The benefit included auctions to raise money for the Alzheimer's Association Greater Idaho.

It was a day filled with the positive benefits of being a well-paid professional athlete, finding causes to support and ways to give back to the community.

"I would have gone crazy to come to this camp with NFL football players," Plummer said.

He encouraged the children at the football camp — all of whom were adorned in blue "Jake Plummer & Optimist Youth Football Camp" T-shirts — to chase their dreams, thank

their parents and put down the video games in favor of outdoor activities.

"Believe in your dreams, set your goals high and believe in yourself," said Plummer, before signing autographs for every kid, coach and organizer of the event.

On a picture-perfect Saturday morning, Plummer seemed perfectly cast as role model.

In some ways, however, it's obvious Plummer still has some growing up of his own to do. The 31-year-old quarterback showed up more than 20 minutes after the camp was scheduled to start and 35 minutes after a short press conference was to begin.

He blamed his mom.

"My mom didn't wake me up," he told campers.

Plummer also was irked by a question about the negatives that come with being a professional athlete.

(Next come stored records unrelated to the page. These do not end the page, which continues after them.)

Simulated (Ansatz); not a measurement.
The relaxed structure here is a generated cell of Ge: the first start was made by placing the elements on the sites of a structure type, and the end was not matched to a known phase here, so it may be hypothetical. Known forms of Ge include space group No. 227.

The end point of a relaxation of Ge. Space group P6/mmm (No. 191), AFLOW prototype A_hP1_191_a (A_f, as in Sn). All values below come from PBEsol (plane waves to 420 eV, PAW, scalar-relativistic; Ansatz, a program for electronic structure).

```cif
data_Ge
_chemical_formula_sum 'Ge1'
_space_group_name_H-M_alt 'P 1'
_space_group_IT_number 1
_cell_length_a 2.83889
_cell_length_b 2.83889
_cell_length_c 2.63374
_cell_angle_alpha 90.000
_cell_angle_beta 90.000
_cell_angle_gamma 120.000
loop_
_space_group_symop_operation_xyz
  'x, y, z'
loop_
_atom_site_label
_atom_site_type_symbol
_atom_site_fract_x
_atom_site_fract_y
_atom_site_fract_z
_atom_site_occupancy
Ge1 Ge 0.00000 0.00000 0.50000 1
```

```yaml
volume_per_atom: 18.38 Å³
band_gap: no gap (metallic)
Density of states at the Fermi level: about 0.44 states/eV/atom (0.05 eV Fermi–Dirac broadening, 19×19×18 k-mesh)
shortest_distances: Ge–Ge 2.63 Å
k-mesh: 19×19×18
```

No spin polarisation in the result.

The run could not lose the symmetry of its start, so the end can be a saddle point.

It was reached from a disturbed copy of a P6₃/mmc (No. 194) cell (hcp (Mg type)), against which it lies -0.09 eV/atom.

Plummer was involved in a minor car accident in April. The alleged road rage incident, for which Plummer was issued a summons, drew plenty of media attention, including a rebuke from his head coach, Mike Shanahan. At the time, Plummer acknowledged cutting the driver off, and said he was in a hurry to donate a check to charity — a lame excuse.

In his time in Denver, Plummer drew headlines for delivering an obscene gesture to Bronco fans and for ripping a local columnist over a comment concerning his girlfriend.

Plummer began to walk away from Saturday's interview session after the question.

"It's a lot harder than being a video cameraman," he said instead. "If I pick my nose, everyone's going to give me a Kleenex box the next day."

After the camp, a laid-back Plummer elaborated on the inordinate amount of attention he attracts as an NFL quarterback.

"I don't know if you'd call it a fishbowl or if you call it more of what people want to make a big deal about," he said. "... You've got to realize that being an athlete and making a lot of money, there are some negatives that go along with that."

Last year, during the best season of his NFL career in which he led the Broncos to the AFC Championship game, Plummer was constantly asked about his long hair and massive beard.

"It humors me. The attention can humor you sometimes. Just the fact that they made it a big deal is kind of funny," said Plummer, wearing much shorter hair and a few days worth of stubble Saturday.

"I'm kind of humored in some ways, not surprised. Obviously people are into it and into what is going on. It kind of can be amusing sometimes. I try to laugh and enjoy it."

Plummer should heed the advice he dispensed to the kids. He has chased his big dreams from the Optimist fields of Boise to the biggest stages of the NFL — and he's made it, beyond anybody's wildest imagination.

So let the fans boo. Let the drivers honk. Let the media take its shots. Stop with the excuses.

Plummer should keep believing in his dreams, setting his goals high and believing in himself. It got him this far.

After all, if it's good enough for the kids, it should be good enough for him.